FINANCIAL STATEMENT PREPARATION –

The following events occurred at MGR Company during its first year of business:

a. To establish the MGR, Merry and Mary each contributed a total of $50,000 in exchange for common stock.

b. MGR, or MerryGoRound is an Event Planning Company that specializes in high-end parties. The first year they conducted 94 events and revenue for the first year amounted to $470,000, of which 95% was to be paid by the date of the event and the remainder due within 30 days of the event.

c. Clients owe $15,000 at the end of the year from the services provided in December.

d. At the beginning of the year, a storage building was rented. The company was required to sign a two-year lease for $15,000 per year and make a $3,000 refundable security deposit. The first year’s lease payment and the security deposit were paid at the beginning of the year.

e. At the beginning of the year, the company purchased a full-size Merry-Go-Round at a cost of $100,000 as the signature theme piece of their company. The Merry-Go-Round is expected to be useful for fifteen years. The company paid 20% down in cash and signed a four-year note at the bank for the remainder (with 10% interest-only to be paid annually until maturity). Since each event includes the Merry-Go-Round, MGR also purchased a flatbed trailer to haul it with, for $8,000, also with an expected 15 year life. MGR must lease a large truck to haul the trailer for each event, which costs $1,000 per day.

f. Other operating expenses, including wages, deprecation on other equipment, utilities, and rent on the storage building noted in (d) and (e) above, totaled $136,000 for the first year. No expenses were accrued or unpaid at the end of the year.

g MGR purchased other equipment (tables & carts, ice machine, food heating trays and bags, helium tanks, music system, etc) for $10000 with an estimated life of 10 years and no salvage value. Salaries and wages for the year total $112,800 including payroll taxes.

h The company declared and paid a $50,000 cash dividend at the end of the first year.

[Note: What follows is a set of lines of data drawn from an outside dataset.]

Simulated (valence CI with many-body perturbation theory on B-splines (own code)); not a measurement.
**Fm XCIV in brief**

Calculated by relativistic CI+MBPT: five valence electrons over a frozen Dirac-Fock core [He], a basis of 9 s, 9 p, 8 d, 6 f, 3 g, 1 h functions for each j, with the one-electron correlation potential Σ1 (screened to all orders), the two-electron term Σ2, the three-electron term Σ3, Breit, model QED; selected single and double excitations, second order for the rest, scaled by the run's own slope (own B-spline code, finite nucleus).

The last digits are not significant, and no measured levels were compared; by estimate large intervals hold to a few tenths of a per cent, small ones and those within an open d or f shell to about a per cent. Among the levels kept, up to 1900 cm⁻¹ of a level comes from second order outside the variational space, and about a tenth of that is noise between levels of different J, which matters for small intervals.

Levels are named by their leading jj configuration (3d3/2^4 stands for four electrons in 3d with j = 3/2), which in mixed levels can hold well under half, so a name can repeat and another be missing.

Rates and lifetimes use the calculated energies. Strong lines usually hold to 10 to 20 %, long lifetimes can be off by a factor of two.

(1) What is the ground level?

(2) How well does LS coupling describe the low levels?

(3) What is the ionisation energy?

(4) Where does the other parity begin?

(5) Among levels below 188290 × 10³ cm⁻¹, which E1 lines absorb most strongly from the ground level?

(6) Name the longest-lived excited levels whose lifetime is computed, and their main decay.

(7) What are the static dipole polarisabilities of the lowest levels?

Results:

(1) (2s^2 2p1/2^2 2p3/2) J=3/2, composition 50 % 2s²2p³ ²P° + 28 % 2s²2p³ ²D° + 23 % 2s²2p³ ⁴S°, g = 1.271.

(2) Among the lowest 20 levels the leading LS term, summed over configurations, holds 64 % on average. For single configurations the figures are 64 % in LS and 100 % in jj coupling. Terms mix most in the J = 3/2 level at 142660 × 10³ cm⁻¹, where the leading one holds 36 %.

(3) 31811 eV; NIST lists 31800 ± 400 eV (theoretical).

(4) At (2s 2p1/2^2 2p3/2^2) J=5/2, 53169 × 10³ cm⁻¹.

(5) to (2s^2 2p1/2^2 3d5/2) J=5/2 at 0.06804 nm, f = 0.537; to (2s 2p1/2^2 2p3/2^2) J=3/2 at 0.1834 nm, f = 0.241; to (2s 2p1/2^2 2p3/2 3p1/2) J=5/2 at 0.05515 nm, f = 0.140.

i MGR is in the 35% corporate tax bracket.

Required​

1 Prepare an income statement for the first year.

2 Prepare a balance sheet as of the end of the first year.

3 Prepare a statement of retained earnings as of the end of the first year.

4 Prepare a statement of cash flows for the first year using the direct method in the Operating Activities section.

5 Complete both a horizontal and vertical analysis of the Income statement.

6 Did the company generate more or less cash flow from operations than it earned in net income? Explain why there is a difference.

7 Compute, explain & analyze the following ratios:

a Gross Profit

b Operating Leverage ratio

c Return on common equity

d Current ratio

e Operating Cash flow to current liabilities

f Long-term debt to assets

g Interest coverage

Complete the financial statements and analyses for the case in the file.  Be sure to explain your findings and make recommendations to the owners for next year.

Hint: You may want to show each transaction in the Accounting Equation to be sure you are getting all the activities in the correct parts of the financial statements.